RAG vs fine-tuning is the wrong frame. The right frame is: prompting first, RAG when the knowledge is too big or too dynamic to fit in a prompt, fine-tuning last and only when the previous two are exhausted.
When RAG wins
- Knowledge updates frequently (docs, tickets, policies, product specs).
- You need citations or auditability for compliance.
- Knowledge is large (>10k documents) and doesn't fit in a context window.
- Multi-tenant: each customer has their own data and you cannot mix.
- You want one base model serving many use cases via different retrieval indices.
When fine-tuning wins
- You need a specific output format / style / persona the prompt cannot reliably enforce.
- Inference latency or unit cost is a hard constraint, and a smaller fine-tuned model beats a large frontier model on your task.
- The task is structured extraction with consistent schemas and you have 1,000+ labeled examples.

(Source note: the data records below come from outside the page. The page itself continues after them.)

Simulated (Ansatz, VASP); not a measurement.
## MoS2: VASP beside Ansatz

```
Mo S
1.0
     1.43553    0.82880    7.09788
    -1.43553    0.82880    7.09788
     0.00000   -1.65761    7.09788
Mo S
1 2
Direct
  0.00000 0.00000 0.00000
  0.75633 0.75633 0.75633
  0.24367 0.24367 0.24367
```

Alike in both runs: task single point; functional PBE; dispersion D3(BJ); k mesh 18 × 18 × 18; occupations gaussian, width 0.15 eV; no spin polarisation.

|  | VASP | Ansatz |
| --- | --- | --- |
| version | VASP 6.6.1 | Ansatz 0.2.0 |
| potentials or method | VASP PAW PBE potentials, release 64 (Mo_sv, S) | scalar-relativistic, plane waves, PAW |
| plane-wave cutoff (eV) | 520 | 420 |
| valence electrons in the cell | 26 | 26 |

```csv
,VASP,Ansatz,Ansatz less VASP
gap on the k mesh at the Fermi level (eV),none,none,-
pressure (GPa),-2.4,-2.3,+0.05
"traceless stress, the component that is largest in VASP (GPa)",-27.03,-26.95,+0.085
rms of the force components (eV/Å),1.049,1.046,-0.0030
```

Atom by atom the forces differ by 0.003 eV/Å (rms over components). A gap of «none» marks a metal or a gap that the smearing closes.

- You need to teach a specialized vocabulary or domain language the base model genuinely doesn't know.
When you do both
Common production pattern: fine-tune a small model for the structured output / extraction task, then RAG for the knowledge-grounded reasoning task, with the fine-tuned model consuming the retrieval context.
Cost comparison, roughly
| Approach | Setup | Per-query cost | Maintenance |
|---|---|---|---|
| Prompting only | Low | Higher tokens | Low |
| RAG | Medium (indexing + retrieval infra) | Tokens + retrieval | Medium (index refresh, eval) |
| Fine-tuning | High (training data + runs) | Lower tokens | High (retraining cadence) |
| RAG + fine-tune | Highest | Lowest at scale | Highest |